Tuesday, December 23, 2008

Why the Economy Might Recover Faster

An article in the US News & World Reportlists five reasons why the economy may recover faster than previously thought:

1) Plunging oil prices. It was only five months ago that oil prices hit a record high of $147 a barrel. Now they're below $40 thanks to slowing global demand. At the same time, gas prices have plunged from over $4 a gallon to around $1.67 nationally. (And some analysts think they're heading to a buck a gallon.) And just as high energy prices were a drag on the economy last summer, they're giving it a boost heading into 2009. JP Morgan Chase economist James Glassman estimates that the drop in oil prices represents "a boost equivalent to a $350 billion stimulus." To bring that down to the average consumer, Glassman explains, think of it this way: The typical household drives 15,000 miles annually. So a drop in gas prices to, say, $1.50 a gallon would represent a savings in their annual gas bill of $2,500 from when gas was at $4. This could boost GDP growth by as much as two percentage points.
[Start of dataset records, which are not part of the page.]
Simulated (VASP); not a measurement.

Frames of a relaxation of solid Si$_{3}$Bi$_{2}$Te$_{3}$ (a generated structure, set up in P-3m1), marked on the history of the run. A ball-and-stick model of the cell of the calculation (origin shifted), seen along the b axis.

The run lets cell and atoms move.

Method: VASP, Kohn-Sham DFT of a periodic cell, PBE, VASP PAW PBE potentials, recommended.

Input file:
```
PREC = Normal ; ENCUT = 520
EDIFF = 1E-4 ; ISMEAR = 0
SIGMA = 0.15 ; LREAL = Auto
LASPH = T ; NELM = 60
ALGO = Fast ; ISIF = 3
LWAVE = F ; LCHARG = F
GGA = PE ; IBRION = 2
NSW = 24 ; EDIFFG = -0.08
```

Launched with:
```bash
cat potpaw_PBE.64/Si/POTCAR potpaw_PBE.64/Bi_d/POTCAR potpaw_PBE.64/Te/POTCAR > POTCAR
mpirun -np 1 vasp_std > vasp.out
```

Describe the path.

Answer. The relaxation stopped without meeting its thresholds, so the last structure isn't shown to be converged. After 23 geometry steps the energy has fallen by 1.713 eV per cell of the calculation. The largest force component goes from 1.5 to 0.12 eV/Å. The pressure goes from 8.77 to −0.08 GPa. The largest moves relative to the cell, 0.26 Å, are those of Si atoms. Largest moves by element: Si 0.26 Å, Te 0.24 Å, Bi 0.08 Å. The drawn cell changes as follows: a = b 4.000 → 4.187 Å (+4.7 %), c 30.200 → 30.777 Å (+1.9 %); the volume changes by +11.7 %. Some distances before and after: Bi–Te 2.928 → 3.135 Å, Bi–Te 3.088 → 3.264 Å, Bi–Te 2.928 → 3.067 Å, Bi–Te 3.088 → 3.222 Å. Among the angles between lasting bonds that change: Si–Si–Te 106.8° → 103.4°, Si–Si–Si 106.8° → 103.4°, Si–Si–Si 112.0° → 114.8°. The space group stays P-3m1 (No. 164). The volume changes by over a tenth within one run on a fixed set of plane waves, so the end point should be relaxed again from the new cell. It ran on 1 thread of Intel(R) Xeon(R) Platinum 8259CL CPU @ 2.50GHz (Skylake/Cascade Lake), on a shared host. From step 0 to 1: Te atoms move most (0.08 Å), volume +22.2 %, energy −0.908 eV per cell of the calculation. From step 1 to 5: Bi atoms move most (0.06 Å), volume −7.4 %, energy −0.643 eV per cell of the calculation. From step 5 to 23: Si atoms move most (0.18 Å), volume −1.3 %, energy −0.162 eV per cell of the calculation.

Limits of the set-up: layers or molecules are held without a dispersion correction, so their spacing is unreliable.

2)Falling mortgage rates. If there's anything falling as fast as energy prices it's mortgage rates. Rates for a 30-year, fixed-rate mortgage fell to a low, low 5.19 percent last week thanks to the Federal Reserve's pledged efforts to purchase mortgage securities. That should help housing affordability and the ability of current homeowners to refinance their mortgages. And even more good news could be on the way if you don't mind Uncle Sam borrowing billions more for yet another bailout: The Treasury Department is reportedly considering a plan to push mortgage rates to as low as 4.5 percent for new homebuyers and, perhaps, even for current homeowners who want to refinance. Investment strategist Edward Yardeni thinks if rates could get pushed down to 4 percent, either via the Fed or Treasury's efforts, the economic impact would be amazing. He figures that the average rate on the $10 trillion in outstanding mortgages is about 6 percent. A two-percentage-point drop would amount to a $200 billion annual tax cut for the 45 million American households with mortgages.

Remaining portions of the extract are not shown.